Customer Friendly RERA Proving to be Encouraging for Private Equity Investors
RERA came into existence in the year 2016 and aims at protecting the rights of home buyers. It also helps in encouraging private equity investors by keeping a focus on their interests and assuring the safety of their invested money.
In this blog, we will discuss mainly on how Customer friendly RERA encourages private equity investors. Let’s begin with a short introduction on RERA.
What is RERA?
The Real Estate (Regulation and Development) Bill, 2016 was passed by the Parliament in March 2016. Consequently, the Real Estate (Regulation and Development) Act, 2016 came into effect on 1st May 2017. The main objective of the Act was to protect the rights of home-buyers and encourage private equity investors too. The Act came into effect at a time when the sector acutely needed accountability and transparency.
Key aspects of RERA
- It paved the way for the setting up of the Real Estate Regulatory Authority that intends to help regulate the Act better and in the best interest of all market participants – the developer, the home buyer, the lender and the private equity investors.
- All real estate projects need to be registered with this Authority. Even projects that were still to receive the occupation certificated needed to register. Housing and commercial projects can now be marketed only after receiving all approvals from concerned government offices as well as after its registration with the Real Estate Regulatory Authority is completed.
- In May 2017, 13 states and Union Territories had notified rules under RERA.
- Details of the developer, the promoter and the said project need to be uploaded on the website of the Authority. Even details of previous projects – completed or incomplete – needs to be uploaded online.
- The definition of a ‘promoter’ was widened. Under the new Regulation, a promoter is any person that constructs or sells/markets the constructed property.
- Step-in rights of the private equity investor made been more stringent. Under RERA registration, investors can still step-in in case of default by the developer, but it needs consent of two-thirds of home buyers who have already been allotted in the project as well as the Real Estate Regulatory Authority. This means that the private equity investor would need to work with allottees to get the project completed.
- Developers can repay the principal sum to investors and interest payable to lenders from 30% of amount received from allottees as 70% needs to be deposited in another account that can be used for construction costs and land development costs only, unless otherwise specified. This regulation is open to be modified at the state-level.
How has the performance of the sector been post-implementation of RERA?
- Residential sector
|Increase in sales in the sector in metro cities
|Jan – June 2018
|Rise in home prices Year-on-Year
|Jan – March 2018
- Commercial Realty
|Increase in corporate leasing activities year-on-year
|Jan – June 2018
|Institutional investment in real sector
|$ 5.5 billion
Analysing the performance:-
Pre-RERA Period- A Cautious Approach
In the pre-RERA period, the real estate sector was able to attract private equity investments successfully though both – domestic and foreign – investors had a cautious approach because they felt that the sector is highly unregulated in this country. Overall, the real estate sector in India in the pre-RERA period was sluggish because all concerned parties were still reeling under the effects of demonetization and GST (Goods and Service Tax). Then came in RERA in 2017 and further slowed down the industry. At the same time, the relaxation in Foreign Investment regulations in real estate witnessed several interested private equity parties lining up in India to invest in the sector. Most players were taking their own time, however, to get adjusted to the various compliances and regulations that were associated with GST and more importantly with RERA.

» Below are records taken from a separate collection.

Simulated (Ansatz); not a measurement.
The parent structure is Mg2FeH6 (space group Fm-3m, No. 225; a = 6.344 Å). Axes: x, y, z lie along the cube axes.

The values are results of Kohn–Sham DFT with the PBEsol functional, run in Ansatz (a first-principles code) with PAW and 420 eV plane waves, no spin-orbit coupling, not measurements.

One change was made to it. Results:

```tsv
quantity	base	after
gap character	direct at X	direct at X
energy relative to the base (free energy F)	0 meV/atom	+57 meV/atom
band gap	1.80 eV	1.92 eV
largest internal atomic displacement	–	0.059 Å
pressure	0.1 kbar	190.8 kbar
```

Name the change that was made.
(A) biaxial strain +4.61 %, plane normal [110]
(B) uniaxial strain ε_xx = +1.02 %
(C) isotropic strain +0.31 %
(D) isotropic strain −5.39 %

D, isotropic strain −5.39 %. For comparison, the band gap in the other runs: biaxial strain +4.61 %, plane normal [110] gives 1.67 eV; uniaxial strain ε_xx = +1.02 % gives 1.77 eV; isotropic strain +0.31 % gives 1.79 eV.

Pro-customer RERA-A Balanced Approach
As soon as the pro-customer RERA was launched, the private equity investors became more watchful in their approach towards making future investments. One main reason behind this cautious approach was that the RERA is concentrated more into protecting the interests of home buyers which investors felt might cause a conflict with their economic and financial interests. For example, the promoter clause – suddenly, the investors came under the classification of a promoter because of their investment and/or their name being a part of the project and/or their role in marketing the project. The private investors obviously did not welcome this because it meant another long-drawn list of obligatory compliances like compulsory filing with the regulator, insuring the project, procuring completion certificate, ensuring timely delivery etc. which needed to be fulfilled mandatorily else it would attract penalization. Also, it proved to be detrimental to Indian private equity investors who typically like to be involved actively in the project by virtue of them being shareholders. But under RERA, shareholders were also promoters which meant that risks could be passed onto them.
What eventually happened is that while drawing up the investment documents, it was felt necessary to do it in a way that it would reflect the non-participative nature of the investor’s role especially in the management of the project and its implementation so that they could veer away from being labelled as promoters.
RERA-Exit and ROI Policy
The other aspect that made the private investors vigilant was the exit and return on investment policy of RERA. In the pre-RERA period, the developers were required to first pay off the investor from the money received from allottees. However, now, 70% of this money is required to be deposited in a separate account and needs to be used for construction and paying the land costs. This effectively means that the developers utilize the balance 30% to repay the private investors. Of course, all states have different interpretations to this rule – while Maharashtra has classified repayment and returns under cost of construction, Karnataka has not done so. While this clause does not directly hit the investor, it could cause delays in repayment of principal or payment of returns. Here again the need to re-negotiate on the investment documents like a hybrid debt etc. with stricter default clauses and indemnities has been felt.
2018-Beginning of A Brighter And Encouraging Era
In this backdrop, the sector picked- up encouragingly in 2018 – thanks to reforms like RERA – firstly because it helped the system become more transparent and professional and home buyers felt confident in buying properties. While on the other hand, the private investors – domestic and foreign – including institutional entities felt positive of investing their money in the sector. One important aspect of RERA that was welcomed from the private equity investors was the availability of factual data by the developers on the official website of the Real Estate Regulatory Authority that helped in averting their falling in traps of misrepresented information. The other thing about RERA that investors felt was commendable were the step-in rights bestowed on them that they feel will ensure that the developer finishes the project on time and gives possession as per schedule.
Positive Increase in Institutional Investments
The institutional investments in the sector have also grown tremendously – it registered the highest amount in 2018 ever since 2009. The provision of Real Estate Investment Trusts (REITs) listing coupled with growing demand for office spaces has been the major reasons behind this growing interest of institutional investors to invest in the commercial realty sector.
Overall, RERA has helped in regulating the sector clarifying lots of ambiguities that existed previously and hence holds the promise of making things better for the consumer and the private investor in the realty sector. As of July 2018, 25000 projects were registered with the Real Estate Regulatory Authority. RERA is being viewed positively by investors also because it has forced developers to focus on completion of projects and deliver them on time.